"Hitch-22": Christopher Hitchens' name-dropping charade

Despite same-sex titillations, "Hitch-22" is an arrogant justification of the atheist's complicity in the Iraq war

Published June 1, 2010 3:22PM (EDT)

Christopher Hitchens, polemicist and frequent radio and TV commentator, debates w[ith George Galloway, a member of the British parliament], in Baruch College in New York September 14, 2005. [Galloway kicked off a tour for his new book "Mr. Galloway Goes To Washington, The Brit Who Set Congress Straight About Iraq" in Boston.]   (© Shannon Stapleton / Reuters)
Christopher Hitchens, polemicist and frequent radio and TV commentator, debates w[ith George Galloway, a member of the British parliament], in Baruch College in New York September 14, 2005. [Galloway kicked off a tour for his new book "Mr. Galloway Goes To Washington, The Brit Who Set Congress Straight About Iraq" in Boston.] (© Shannon Stapleton / Reuters)

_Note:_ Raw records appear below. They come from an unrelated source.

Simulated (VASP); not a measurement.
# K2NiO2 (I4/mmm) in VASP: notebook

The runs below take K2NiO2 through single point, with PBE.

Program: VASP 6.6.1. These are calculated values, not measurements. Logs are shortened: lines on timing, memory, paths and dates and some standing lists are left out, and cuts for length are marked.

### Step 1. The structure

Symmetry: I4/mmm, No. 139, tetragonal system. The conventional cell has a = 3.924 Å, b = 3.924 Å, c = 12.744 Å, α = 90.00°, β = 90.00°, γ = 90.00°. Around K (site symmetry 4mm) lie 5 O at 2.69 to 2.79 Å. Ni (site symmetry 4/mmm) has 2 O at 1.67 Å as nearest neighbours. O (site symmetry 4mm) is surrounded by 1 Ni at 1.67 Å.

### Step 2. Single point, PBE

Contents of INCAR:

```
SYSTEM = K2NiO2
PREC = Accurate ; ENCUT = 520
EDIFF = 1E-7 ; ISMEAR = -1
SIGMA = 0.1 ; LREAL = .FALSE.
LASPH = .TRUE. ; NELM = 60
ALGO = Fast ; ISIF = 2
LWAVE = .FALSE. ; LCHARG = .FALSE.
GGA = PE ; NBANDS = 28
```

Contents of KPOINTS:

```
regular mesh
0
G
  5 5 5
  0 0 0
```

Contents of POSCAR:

In interviews, Christopher Hitchens -- pre-9/11 journalist and public intellectual turned celebrity journalist, TV talk show pundit and professional atheist -- is calling "Hitch-22" "a selective memoir." And while all memoirs, of course, are selective, Hitchens' is really selective. 

The book certainly isn't an autobiography. His icon, George Orwell, said that "Autobiography is not to be trusted unless it reveals something disgraceful," and Hitchens fails to mention that his first wife was pregnant with his child when he left her. In fact, there is barely any mention of his three children, only a passing mention of his current wife, and none at all of his younger brother, Peter, a right-wing columnist in England.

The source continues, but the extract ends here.